The progressive in the Liberty News TV skit wants Obama to propose a nationwide light-rail system. “Where’s the bold plan to get us out of fossil fuels and into alternative energies?” she asks. The others in the room, not yet convinced, roll their eyes, fold their arms, and lean back in their chairs.

“Liberals can be confrontation-averse,” Hurowitz says. But that causes a problem because Republicans and conservatives don’t play by the same tolerant, inclusive, consensus-building rules. “There’s a high price to non-confrontation in politics,” Hurowitz says, noting the wins racked up by the right, and suggesting “Democrats should start acting more like principled conservative activists.”

“We have to cultivate a great love for progressive values (and) at the same time a recognition that putting those values into place requires standing up for what you believe in and fighting hard against those who disagree with you. That is the challenge”

Dreams
“Forty years worth of political science research shows that being a proud progressive makes political sense for Democrats,” Hurowitz writes very early in his book. “Candidates can take quite unpopular positions without suffering major negative political consequences. So long as they do it with sincerity, integrity, and passion, they’re unlikely to lose many votes because of it,” he writes.

That’s where Obama fell down on the warrantless-wiretapping vote. Hurowitz’s analysis suggests the vote hurt Obama’s image not so much because it put him in the Bush camp for a bit, but because it cast doubt on his forthrightness as a principled leader.

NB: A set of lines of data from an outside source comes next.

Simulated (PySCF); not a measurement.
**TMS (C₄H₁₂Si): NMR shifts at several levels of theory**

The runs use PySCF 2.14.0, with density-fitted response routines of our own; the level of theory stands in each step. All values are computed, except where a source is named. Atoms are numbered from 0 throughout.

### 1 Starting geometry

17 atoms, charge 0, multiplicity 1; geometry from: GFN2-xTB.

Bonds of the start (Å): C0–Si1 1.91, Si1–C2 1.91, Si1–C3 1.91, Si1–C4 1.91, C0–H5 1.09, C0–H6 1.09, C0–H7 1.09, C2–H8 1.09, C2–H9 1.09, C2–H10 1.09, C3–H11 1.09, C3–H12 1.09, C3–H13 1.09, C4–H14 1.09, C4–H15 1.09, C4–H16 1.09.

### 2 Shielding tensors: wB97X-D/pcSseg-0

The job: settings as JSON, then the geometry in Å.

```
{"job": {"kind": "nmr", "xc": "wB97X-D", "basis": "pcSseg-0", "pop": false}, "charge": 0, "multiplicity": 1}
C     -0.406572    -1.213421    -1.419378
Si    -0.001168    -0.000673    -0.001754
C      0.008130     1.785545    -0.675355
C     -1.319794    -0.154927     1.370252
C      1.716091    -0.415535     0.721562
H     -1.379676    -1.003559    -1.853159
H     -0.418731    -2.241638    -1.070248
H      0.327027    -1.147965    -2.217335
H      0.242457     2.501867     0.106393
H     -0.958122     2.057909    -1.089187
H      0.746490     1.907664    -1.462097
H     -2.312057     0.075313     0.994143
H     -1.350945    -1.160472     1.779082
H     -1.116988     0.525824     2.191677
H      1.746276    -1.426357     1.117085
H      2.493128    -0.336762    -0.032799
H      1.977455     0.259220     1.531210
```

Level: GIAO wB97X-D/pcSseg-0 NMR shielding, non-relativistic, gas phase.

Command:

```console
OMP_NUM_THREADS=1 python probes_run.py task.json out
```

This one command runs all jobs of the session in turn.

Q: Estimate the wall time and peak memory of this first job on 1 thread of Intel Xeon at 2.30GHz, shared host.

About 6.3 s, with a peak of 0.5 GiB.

The penalty for errors like that can be severe. Progressives who are disappointed don’t vote Republican, but they do the next-worst thing: they don’t vote at all. (Or, if they do vote, they go for a third-party candidate.)

So how can Obama win? First up, Hurowitz says, is “emphasize partisan affiliation.” The main factor in which candidate a voter supports is party self-identification. Right now “more people identify themselves as Democrats than Republicans, and that is the single biggest thing that’s going to help Obama this year,” he says.

Obama’s “task is to make sure Democrats don’t defect,” which means making sure they’re not disappointed in him or thinking of him as a bad leader. One way to do that is to declare his principles and describe himself in opposition to McCain. Another way is to do what progressives have already begun doing, and portray McCain not as “the independent he seeks to portray himself as but rather a lackey of President Bush and the Republican establishment,” Hurowitz says.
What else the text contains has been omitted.